Our taxi driver Arturo turned out to be quite the resource. He had run a mechanic's shop in San Diego for ten years, and had a daughter who was a citizen, but returned to Mexico in order to finally get the proper papers. He had been building a taxi business in Juarez and trying to get together enough money to get his papers through. Mexico, he said, was hopeless. The men with machine guns at the border were actually from the Mexican army. Like in Tijuana, the army had come in and disbanded a hopelessly corrupt police force, but was having little success in combating the drug cartels. Arturo's favorite restauraunt had been bombed the day before for failing to pay protection money, he said. We took a bus out of Juarez in another hour, heading for the relative safety of Chihuahua.

We rode a cushy airconditioned bus for five hours, through a sweeping desert of blonde grass with dark mountains rising like islands above it. In Chihuahua, we couchsurfed with three uproarious bachelors that Ashley contacted for us with her couchsurfing account. Koko, Polo, and Gusano, as they called themselves, were a photographer, a professor, and a radio show host respectively. They had opted out of the traditional early marriage and were having a great time sharing a house and hosting lots of travelers. Their house was a simple affair, with smooth brick floors, basic furniture, mattresses on the floor for us, and a few pictures of scantilly clad women. We had a great time with them, drinking and joking and playing puzzle games and taking silly pictures for two nights. It was hard to leave, but Chihuahua itself has little more to offer than a few shady plazas in front of old churches. Gusano said goodbye to us on the radio before we took the bus west into the mountains.


The last four days I've been in a cute little town called Creel, exploring Copper Canyon country. It's been fun meeting travelers at the hostel here. We've adopted Priska, a beautiful swiss ski instructor into our trio, and managed to drag various other travelers out to the bar and riding around on rented mountain bikes with us. Last night we got together a crew of seven to go camp at a hotsprings in the bottom of one of the canyons. We rented bikes and rode the twenty two kilometers out of town with packs. At the bottom, Priska and I were last and we caught a ride with a truckload of raucious police for the last stretch. Ended up having an uproarious evening drinking and joking and singing songs with them in the many hottubs by the river. I had convinced one of the guys who had a bike rack to jerry rig my guitar to the back of his bike and bring it down (yes, I brought the guitar. It was easier than trying to mail it home, and now I'm glad). As soon as I brought it out, all the various groups of people in the tubs were shouting me over and asking for songs and singing along. I met everyone! After sunset fireflies came out above the river, and the hills around us were covered in little blue points of light that turned out to be caterpillars with luminescent eyes. It was lovely.

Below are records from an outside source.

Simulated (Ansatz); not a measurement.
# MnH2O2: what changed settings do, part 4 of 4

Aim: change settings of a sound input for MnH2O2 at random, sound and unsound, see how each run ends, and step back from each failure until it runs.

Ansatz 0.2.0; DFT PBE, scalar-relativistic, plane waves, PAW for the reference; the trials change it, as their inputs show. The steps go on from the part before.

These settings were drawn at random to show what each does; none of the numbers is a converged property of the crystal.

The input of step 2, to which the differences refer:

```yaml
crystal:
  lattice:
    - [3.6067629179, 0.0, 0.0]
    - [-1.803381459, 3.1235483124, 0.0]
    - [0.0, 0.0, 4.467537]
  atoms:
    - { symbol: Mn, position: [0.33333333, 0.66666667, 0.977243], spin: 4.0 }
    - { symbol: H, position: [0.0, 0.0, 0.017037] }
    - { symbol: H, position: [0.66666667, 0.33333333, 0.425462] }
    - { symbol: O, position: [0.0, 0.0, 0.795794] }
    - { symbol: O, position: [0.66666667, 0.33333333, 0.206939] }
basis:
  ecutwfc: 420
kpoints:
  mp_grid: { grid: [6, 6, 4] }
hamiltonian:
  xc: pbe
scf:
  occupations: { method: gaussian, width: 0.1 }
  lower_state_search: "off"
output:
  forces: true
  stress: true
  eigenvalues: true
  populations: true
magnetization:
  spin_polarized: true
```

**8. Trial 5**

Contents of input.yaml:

Tomorrow, I'm headed into the canyon again with Jarret. Ashley twisted her ankle pretty badly a couple days ago and can't come backpacking with us. She was really sad about it until we realized that it just meant she would have to go hang out on the beach with Priska in Mazatlan for a few extra days.

Tuesday, October 14, 2008

Texas (aka - one month living out of a barn)







West Texas was absolutely stunning. Guadalupe Mountains National Park is a steep reef of limestone cliffs and canyons that towers over the northern Chihuahuan desert, to the northeast of El Paso. It is surprisingly lush - green grasses intermixed with chaparral, spiny agaves and cactus. Green even in September! There were many maples and oaks in the canyon bottoms, and a sparse forest of juniper and pine at higher elevations.

My trail crew spent four weeks camped in a meadow at the bottom of Dog Canyon. We had the use of part of a barn, with refrigerators, electricity and running water. I felt like I was swimming in luxury after doing the backcountry crew in Idaho, where we had no fresh food and all our water had to be carried half a mile uphill. The stars out there just overwhelm the sky, and there were dozens of deer that came down to our meadow in the evenings (we tried to get some of the bucks to stop fighting each other and take on Salas, with an improvised rack of antlers made of tools, to no avail). Everyone on the crew was great in their own way. We had a lot of fun together! . Our trail project turned out to be in a wilderness area, so I didn't get to use anything cool like dynamite, but we did have an awesome three mile hike up the canyon and out onto a ridge to get to work every day. Thanks to hiking six miles a day and moving so many boulders to make stone steps I'm in the best shape I've been in in years. That's why I love trail crew!